Just like the Spain of my youth.

The toilets – I remember many tears in my youth, where I had the embarrassment of squatting down behind a tree, at the side of a dusty Spanish road, with my nether regions exposed to any passing insect or giggling doe eyed Spanish boy, because I just couldn’t travel any further looking for an English style toilet to sit on! We had travelled mile after mile, because I had stubbornly refused to use the traditional Spanish “squat pot” – a smelly hole in the ground, with a porcelain tray with dirty footprints on either side, giving you a hint as to where to put your feet! Yuck!! But I wonder, was the tree any better?
Over the past three years I have travelled the length and breadth of Bulgaria, on my business travels – not looking for an English style toilet to sit on, but certainly wishing I could find one!! Mile after mile, I have refused to visit their “squat pots”, but I am happy to report that they are now cottoning on – many of the little roadside cafes and bars of the rural regions have now been re-furbished, and you can find more and more “proper” toilets”, and in the tourist resorts, it would be very unusual to have to go looking for your own private “tree”!
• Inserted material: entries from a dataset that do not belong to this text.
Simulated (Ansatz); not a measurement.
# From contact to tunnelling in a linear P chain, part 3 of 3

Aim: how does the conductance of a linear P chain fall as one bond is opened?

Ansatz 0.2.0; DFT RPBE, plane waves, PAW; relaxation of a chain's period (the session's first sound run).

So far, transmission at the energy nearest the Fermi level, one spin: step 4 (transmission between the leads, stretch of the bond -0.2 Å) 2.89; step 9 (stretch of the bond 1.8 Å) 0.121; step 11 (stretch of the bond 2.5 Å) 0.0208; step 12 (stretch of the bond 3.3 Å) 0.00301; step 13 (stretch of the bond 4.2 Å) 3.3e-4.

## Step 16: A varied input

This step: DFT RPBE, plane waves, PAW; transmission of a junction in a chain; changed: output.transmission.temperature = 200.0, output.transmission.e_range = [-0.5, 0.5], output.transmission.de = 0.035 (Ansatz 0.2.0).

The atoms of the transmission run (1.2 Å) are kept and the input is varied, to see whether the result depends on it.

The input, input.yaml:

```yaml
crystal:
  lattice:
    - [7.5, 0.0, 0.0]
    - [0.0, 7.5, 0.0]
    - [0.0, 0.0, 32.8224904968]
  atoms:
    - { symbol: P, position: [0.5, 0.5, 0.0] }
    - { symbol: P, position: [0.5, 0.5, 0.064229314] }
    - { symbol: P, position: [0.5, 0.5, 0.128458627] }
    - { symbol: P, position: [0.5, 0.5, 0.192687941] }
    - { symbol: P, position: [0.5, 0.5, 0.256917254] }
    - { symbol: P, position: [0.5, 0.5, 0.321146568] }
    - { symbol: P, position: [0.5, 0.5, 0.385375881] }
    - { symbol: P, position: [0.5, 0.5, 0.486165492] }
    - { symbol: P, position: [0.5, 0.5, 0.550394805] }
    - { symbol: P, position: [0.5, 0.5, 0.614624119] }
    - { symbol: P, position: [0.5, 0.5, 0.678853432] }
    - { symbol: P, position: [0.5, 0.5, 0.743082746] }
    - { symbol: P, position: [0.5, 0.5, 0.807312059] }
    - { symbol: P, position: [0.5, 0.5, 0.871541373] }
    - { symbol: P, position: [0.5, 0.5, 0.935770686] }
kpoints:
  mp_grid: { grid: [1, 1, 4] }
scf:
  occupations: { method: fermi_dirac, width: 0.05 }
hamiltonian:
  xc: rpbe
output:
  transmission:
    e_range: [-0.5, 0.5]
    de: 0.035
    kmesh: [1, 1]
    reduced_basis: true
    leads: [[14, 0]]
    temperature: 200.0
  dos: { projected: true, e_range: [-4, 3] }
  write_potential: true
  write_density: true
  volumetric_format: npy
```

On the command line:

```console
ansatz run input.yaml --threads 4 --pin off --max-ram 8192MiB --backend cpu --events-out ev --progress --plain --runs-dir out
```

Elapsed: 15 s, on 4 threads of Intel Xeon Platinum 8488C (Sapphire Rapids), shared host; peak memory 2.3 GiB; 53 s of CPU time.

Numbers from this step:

The people – one of the things that stands out from my childhood holidays are the memory’s of the people in Spain. They were always so eagar to please, particularly when you escaped into the countryside. I remember many occasions when we were given fruit from the trees and drinks from the villagers, even though there was no café to speak of, the people genuinely wanted to meet us, to try and chat to us and always to shake hands – that way they could brag to their friends and relations that they had met the foreigners! Bulgaria today is very similar.

As I travel across Bulgaria, from village to village, acquiring property and land, I have the good fortune to meet many Bulgarians – mainly the older generation, the grandmas and grandads left behind to tend the crops. You can see them in summer particularly, bent double from years of hoeing the land that their fathers and their grandfathers tended. Working away in their cut off wellies, with their 80 year old daughters bringing them a glass of home made rakia or beer – they break off to tell you, proudly, how many generations have ploughed those fields, how many brothers and sisters they have left and thrust upon you the fruits of their labours – literally, the largest bulbs of garlic I have ever seen, apples, plums, carrots – you name it they grow it. I suppose when you bear in mind that they get the equivalent of less than £10 per month in pension, they have to grow everything and anything they can, to either eat or exchange with their neighbours. This is an old way of life, a harsh and un-comfortable way of life, but also a calm and un-complicated way of life – many of us, who rush from one crisis to another, watching the clock, reporting to the boss, struggling with the bills, are looking towards this sort of calmer lifestyle for our early retirement.

Many of my clients, whilst not looking to spend generations farming the land, are certainly looking for the peace and tranquillity that comes with rural living, whether it be in the Spain of yesteryear, or the Bulgaria of today, the opportunities to settle in some of the little villages just 30 or 40 minutes from the coast have never been greater. From as little as £8,000 or £9,000, British people are settling in these villages and breathing life back into these havens. Renovating and building properties, alongside their grateful and friendly neighbours, this is a new kind of heaven. You may have a nice 4 by 4, whilst your neighbour has a horse and cart, and you may have a luxurious pool, whilst your neighbour bathes in an old tin bath, and your pension may buy a whole years groceries in one month – but your neighbours won’t mind, they will still share with you what they have, still watch out for you, so they can greet you with a smile and a handshake…..

So is Bulgaria like Spain was 30 years ago? Well in my opinion yes, but Bulgaria is moving faster, learning quicker and has an honesty about it that Spain lost somewhere along the way – Go and see for yourself – Bulgaria has so much to offer everyone.